# I Where does energy of the inductor go?

1. Jul 30, 2015

### goodphy

Hello.

Let's say lossless case where AC voltage source connects to inductor in series. As current increases, energy is stored in form of magnetic field within the inductor. When current decreases, stored energy is released. Question is where this energy goes? Since there is no load and system is lossless, the only place the energy should go is...source?

When the load is connected, the energy is released on both source and the load?

2. Jul 30, 2015

### Hesch

When the current decreases, the flux in the inductor decreases. Thus an emf is induced in the inductor in the same direction as the current:

Emf = dΨn/dt.

So when the current/magnetic energy is decreased, the voltage source ( say a generator ) is "pushed".

3. Jul 30, 2015

### Hesch

To be more exact: P(t) = I(t) * V(t).

Integrated for a period, the result will be zero, but not for a half period.

4. Jul 31, 2015

### Staff: Mentor

The best way to do this consistently is to use the passive sign convention consistently. In the passive sign convention a positive power (voltage * current) represents power going into the component from the rest of the circuit, whereas a negative power represents power going into the rest of the circuit from the component.
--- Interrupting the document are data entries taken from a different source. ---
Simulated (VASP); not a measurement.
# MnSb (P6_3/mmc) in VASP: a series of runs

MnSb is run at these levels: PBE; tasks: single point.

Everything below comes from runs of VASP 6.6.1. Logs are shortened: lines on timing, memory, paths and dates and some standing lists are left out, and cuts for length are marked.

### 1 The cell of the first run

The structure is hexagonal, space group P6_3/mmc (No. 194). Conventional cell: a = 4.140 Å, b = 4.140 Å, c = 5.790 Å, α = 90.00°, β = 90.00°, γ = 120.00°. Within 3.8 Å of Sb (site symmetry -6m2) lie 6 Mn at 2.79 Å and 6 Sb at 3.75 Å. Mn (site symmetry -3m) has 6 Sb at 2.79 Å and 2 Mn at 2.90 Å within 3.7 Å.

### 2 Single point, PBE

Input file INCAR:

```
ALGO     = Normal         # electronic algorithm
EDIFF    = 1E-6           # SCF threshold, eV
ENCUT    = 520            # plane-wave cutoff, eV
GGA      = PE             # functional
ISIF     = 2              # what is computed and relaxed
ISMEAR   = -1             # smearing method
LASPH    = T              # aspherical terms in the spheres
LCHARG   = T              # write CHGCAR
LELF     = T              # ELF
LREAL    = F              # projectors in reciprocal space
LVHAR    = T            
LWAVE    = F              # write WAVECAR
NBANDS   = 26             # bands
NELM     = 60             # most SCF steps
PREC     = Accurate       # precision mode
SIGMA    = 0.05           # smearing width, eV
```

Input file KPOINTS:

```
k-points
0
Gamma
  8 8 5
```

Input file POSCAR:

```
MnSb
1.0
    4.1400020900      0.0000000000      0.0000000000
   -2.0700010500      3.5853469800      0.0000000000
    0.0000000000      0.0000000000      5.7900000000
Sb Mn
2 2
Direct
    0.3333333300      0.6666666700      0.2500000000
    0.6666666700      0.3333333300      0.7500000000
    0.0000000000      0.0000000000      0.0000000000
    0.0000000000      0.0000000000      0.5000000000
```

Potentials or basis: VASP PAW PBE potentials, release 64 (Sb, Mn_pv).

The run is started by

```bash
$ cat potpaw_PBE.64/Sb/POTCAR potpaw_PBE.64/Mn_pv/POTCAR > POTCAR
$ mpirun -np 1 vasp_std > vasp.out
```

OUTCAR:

So, in the setting that you have described the voltage across the source and the voltage across the inductor would be the same, but the current through the source would be the opposite of the current through the inductor. So you will always have that $V \; I_{inductor}=-V \; I_{source}$. Whenever $V \; I_{inductor}>0$ then the source is supplying power to the inductor and whenever $V \; I_{inductor}<0$ then the inductor is supplying power to the source.

5. Jul 31, 2015

### anorlunda

Pity the OP. This thread is way off topic.

It sounds like you did not understand the following, which is the actual answer to your original question.

P=I*V is valid always. It applies for each instant of time, and it applies for the average over any period of time. Of particular interest is the average over a whole AC cycle, which we call AC analysis.

So, choose several points of time within a single AC cycle, and apply P=I*V to each time point. (I, V, and P are all signed scalar quantities) For an inductive load, you should find that P is positive for half the time and negative for half the time. If you average the P values over and entire AC cycle, the answer should be zero. In other words, the energy goes one direction for half the cycle and the other direction for half. All that back and forth adds up to zero; that is what we call "imaginary power".

If the load is pure resistance, do the same exercise. You should find that when V is +, I is + so that P=V*I is +. When V is - then I is -, so that P=V*I is also +. The direction of P is + for all times in the AC cycle. Obviously, when you add up all those + values, the sum is +. This is what we call "real power".

But if you stick to one time point at once, and forget averages, there is no real and imaginary, no zero sum over a whole cycle. There are just values of P(t)=V(t)*I(t) which are sometimes + and sometimes -. That applies always, DC or AC, or any non-sinusoidal signal, or non-repetitive signals. Much of the confusion comes only when trying to characterize behavior over extended intervals of time.

6. Aug 1, 2015

### Staff: Mentor

Instantaneous power = the product of instantaneous current and instantaneous voltage,
i.e., p(t) = i(t).v(t)

When the load is a pure inductance, for part of the sinusoid's cycle the instantaneous power is positive (i.e., above the axis) and this represents power from the source to the load, then for an equal amount of time the instantaneous power is negative, (i.e., below the axis), and this is represents power delivered from the load back to the source. The integral of p(t) is energy, and over one complete power cycle the average is found to be zero, meaning the pure inductance load is indeed lossless---it returns to the source all the energy delivered.

The energy question seems to have been adequately addressed.

Meandering thread cleaned up, and closed.